Investment bank Goldman Sachs JBWere has downgraded most of Australia’s media companies after its economics team cut its growth forecasts for the Australian economy for this year and next.

The downgrades in growth were largely due to “slowing growth in private consumption” and “peaking corporate profit margins” so there are also cuts to growth forecasts for the advertising markets.

No growth at all is forecast for 2009 for TV and radio, while marginal growth is seen for newspapers and still solid, but slowing growth is forecast for online.

The investment bank told clients today that:

Advertising is a corporate discretionary item. It is closely correlated with:

  1. corporate profitability; and
  2. capex and capex intentions. However, it is also worth pointing out that corporate advertisers are also intimately concerned with broader trends in consumer spending (i.e. private consumption, consumer confidence).
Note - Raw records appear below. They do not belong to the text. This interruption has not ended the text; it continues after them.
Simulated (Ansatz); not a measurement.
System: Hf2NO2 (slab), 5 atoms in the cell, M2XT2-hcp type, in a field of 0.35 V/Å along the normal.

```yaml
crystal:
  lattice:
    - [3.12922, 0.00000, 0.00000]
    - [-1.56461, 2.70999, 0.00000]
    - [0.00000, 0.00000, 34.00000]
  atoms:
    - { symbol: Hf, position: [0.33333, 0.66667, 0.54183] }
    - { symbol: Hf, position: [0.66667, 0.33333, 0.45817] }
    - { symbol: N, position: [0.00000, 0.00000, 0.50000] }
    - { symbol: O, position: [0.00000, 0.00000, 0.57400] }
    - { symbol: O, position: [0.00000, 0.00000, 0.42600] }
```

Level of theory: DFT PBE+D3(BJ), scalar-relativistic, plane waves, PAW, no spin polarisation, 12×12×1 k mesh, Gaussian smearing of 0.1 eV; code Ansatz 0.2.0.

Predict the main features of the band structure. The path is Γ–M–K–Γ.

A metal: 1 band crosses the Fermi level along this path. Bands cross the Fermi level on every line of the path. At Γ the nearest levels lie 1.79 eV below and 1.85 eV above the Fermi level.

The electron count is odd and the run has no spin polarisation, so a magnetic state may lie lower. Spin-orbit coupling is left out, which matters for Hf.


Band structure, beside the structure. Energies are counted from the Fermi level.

We have lowered our growth forecasts for the Australian advertising market as a result of our more cautious economic outlook. We believe FY09 will be a cyclical low point for ad market growth.

Goldman said it saw the total ad market this year growing at 7.6%; slowing to 3.2% next year and then bouncing back in 2010 to 6.2%. The breakdown for growth of each medium market is below:

  • Metro newspapers: FY08 +2.0%; FY09 0.0%; FY10 +3.0%.
  • Regional newspapers: FY08 +4.0%; FY09 +0.5%; FY10 +4.0%.
  • Metro FTA TV: FY08 +7.0%; FY09 +0.0%; FY10 +4.0%.
  • Online: FY08 +30.1%; FY09 +22.1%; FY10 +20.0%.
  • Radio: FY08 +5.5%; FY09 0.0%; FY10 +4.0%.

Goldman downgraded its earnings estimates for the majority of media stocks under its coverage. Meanwhile, Merrill Lynch also cut its growth forecasts today and this will no doubt lead to similar cuts for media and other stocks later this week.